Friday, 14 November 2014

Jimmy Tibbs - A Reappraisal

I have just acquired the autobiography of famous boxing trainer Jimmy Tibbs, and he gives his side of the story about him getting a ten year sentence.  This came about with a war between the Tibbs family and the Nichols family and their associates.  Mr Tibbs does raise interesting questions about the trial and conviction of him, his brothers, father and some friends.  Credit where it is due, he puts his hands up to what he did and that he deserved to get put away.  But he and his family were not the only offenders.  The feud started when George Tibbs, then 65, was battered by one of the Nichols brothers, who was in his early twenties.  He admits to the incidents of wounding one of the Nichols Brothers with a shotgun, the attack on Len Kersey, and other incidents.  But he raises the point about why nobody was accountable for slashing the throat of his brother, Bob, who nearly died.  Then there was a car bomb that almost killed himself and his young son.  Just exactly who was responsible for that?  

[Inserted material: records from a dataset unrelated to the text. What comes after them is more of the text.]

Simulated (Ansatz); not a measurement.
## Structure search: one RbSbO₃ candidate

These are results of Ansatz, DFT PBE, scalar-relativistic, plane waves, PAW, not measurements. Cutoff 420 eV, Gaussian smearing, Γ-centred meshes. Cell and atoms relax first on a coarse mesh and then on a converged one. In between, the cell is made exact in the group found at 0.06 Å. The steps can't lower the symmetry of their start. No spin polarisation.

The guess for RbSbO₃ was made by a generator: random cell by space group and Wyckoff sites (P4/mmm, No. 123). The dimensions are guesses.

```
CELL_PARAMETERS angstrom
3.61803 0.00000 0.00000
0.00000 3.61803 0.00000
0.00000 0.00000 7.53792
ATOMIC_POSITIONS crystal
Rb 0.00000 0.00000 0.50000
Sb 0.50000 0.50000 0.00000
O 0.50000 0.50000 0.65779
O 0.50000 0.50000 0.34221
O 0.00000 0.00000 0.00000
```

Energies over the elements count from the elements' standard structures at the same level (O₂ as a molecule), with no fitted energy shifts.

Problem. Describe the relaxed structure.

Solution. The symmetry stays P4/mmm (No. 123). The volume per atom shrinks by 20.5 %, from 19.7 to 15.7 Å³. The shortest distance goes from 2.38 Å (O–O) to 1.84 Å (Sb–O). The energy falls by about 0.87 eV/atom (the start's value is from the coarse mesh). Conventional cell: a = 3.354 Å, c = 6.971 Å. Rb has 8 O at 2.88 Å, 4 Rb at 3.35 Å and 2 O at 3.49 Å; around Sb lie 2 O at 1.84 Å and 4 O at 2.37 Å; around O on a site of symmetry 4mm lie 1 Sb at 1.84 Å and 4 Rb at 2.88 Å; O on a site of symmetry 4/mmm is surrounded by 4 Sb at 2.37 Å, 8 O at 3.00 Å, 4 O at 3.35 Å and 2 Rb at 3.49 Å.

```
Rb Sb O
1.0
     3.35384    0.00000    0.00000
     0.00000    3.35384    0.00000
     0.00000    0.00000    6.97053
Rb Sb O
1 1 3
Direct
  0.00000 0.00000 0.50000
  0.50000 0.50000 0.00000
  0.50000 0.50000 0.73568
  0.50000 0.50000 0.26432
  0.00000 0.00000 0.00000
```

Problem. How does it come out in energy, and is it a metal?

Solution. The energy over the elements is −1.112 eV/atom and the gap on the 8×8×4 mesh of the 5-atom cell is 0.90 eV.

    He openly admits that all these incidents were tit for tat retaliations, not part of a gangland war.  It was a war.  But not an Underworld war.  He said he would do anything when family is threatened or attacked.  The attack on Len Kersey was supposedly for calling them "Pikeys" but he says it was a part of the ongoing tit for tat.  He acknowledges why Commander Bert Wickstead used them as a way of sending a message to the Underworld that warfare will not be tolerated, but was unhappy about a number of things in the Police investigation.  His outrage was the fifteen year sentence handed to his father for "Perverting Justice" but I have not seen any explanation in books about what he was supposed to have done.  He questions why the Nichols Brothers and their associates were never charged over their crimes, but they were.  Over the years, there have been claims that they were going to take over the East End.  I remember one quote as   "....by gun, knife, boot and hatchet"  On a documentary about the Great Train Robbery, former top cop Frank Williams talked about organised crime "...we had problems with the Krays, the Richardsons and later, the Tibbses"

    A couple of books mentioned that the Krays never crossed them up.  Maybe it was because they were a family that would take no shit from anybody and would fight fire with fire if threatened.  Or was that something invented to bolster the perceived image of the Tibbs family.  I certainly knew of a couple of families like that.  They were not villains but tough people who were not pushed around.  One family consisted of five brothers, all hard men, two were seriously hard.  So I can understand where he is coming from on that point.  But he eventually became not only a top trainer, with world champions around him, but a very respected trainer around the world.  What has been written about the Tibbs family concerns the case presented in court - they were the villains of the peace whilst the Nichols` were the victims.  He disputes a number of points in the case against him.  Attempting to run down the Nichols` in his car.  A gun had been left with his prints on it and so went back, slap bang into a load of Police.  Not going to do you much good trying to kill somebody with plenty of Police witnesses.

    Why have I written this post?  Everybody is entitled to a right to reply, and although he has not asked for it, he says he is sick of the incorrect assertions of him and his family.  He says it in his book and in interviews.  His life has been totally dominated by training young men to be world champions, hardly the actions of a "hardened gangster"  and so I put up this post for his side of the story, a story he has now left behind for decades.